There is no ad hominen. If you don't believe it, try to capture it in a quote. Here is the Berkeley source (which makes 3 sources on this page alone): Wallace Matson, Professor Emeritus, UC Berkeley, an Analytic Philosopher who disagrees with part of Rand's epistemology and agrees with much of it and stated that her work was worth serious study. The Philosophic Thought of Ayn Rand, University of Illinois Press, Chicago, 1986. I've put this on several talk pages and all of them have posts from you in the same thread - I assumed you read it. Steve 16:37, 18 January 2007 (UTC)

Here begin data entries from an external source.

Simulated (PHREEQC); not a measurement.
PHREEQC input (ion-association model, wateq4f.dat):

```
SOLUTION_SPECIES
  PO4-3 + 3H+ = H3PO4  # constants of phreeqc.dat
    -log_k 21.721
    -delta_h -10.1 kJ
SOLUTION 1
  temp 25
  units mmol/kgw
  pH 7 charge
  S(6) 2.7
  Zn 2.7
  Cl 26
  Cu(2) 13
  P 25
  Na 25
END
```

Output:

that was the definition of ad hominen steve, if you talk about me and my attitudes instead of addressing the argument, it is ad hominen, a fallacy of the first order and bad argument. anyway, yes, i looked at that book and it is all rand insiders. look at it on google books. it does have an article by anthony flew, that might be citable, but given the book is mainly articles by uyl and rasmussen and rand.... --Buridan 16:45, 18 January 2007 (UTC)
I'm familiar with the definition of ad hominen. The argument being addressed is that you, by your own statement, will never accept as a source anyone that says Rand is a philosopher. That is directly on point to any claim that you make that a source provided for Rand is inadequate. You grudgingly admit that Anthony Flew's article might be acceptable as a cite, then dismiss it referring to the books contributers: "...it is all rand insiders." That is tantamount to claiming that there is something wrong with Anthony Flew, Wallace Matson, Tibor Machan, J. Charles King, Douglas Den Uyl and others - which is an ad hominen attack on them rather than showing any evidence that their credentials are suspect or integrity lacking. You denigrate them with no evidence, just unsupported insinuations. The other ad hominen attack in these posts is your persistence in trying to wrongly stick me with that label. If anyone discusses Rand in an article you refer to them as Rand insiders or biased. When I provide valid sources, you decide that I must trying to 'promote' Rand. That IS the argument. Steve 19:56, 18 January 2007 (UTC)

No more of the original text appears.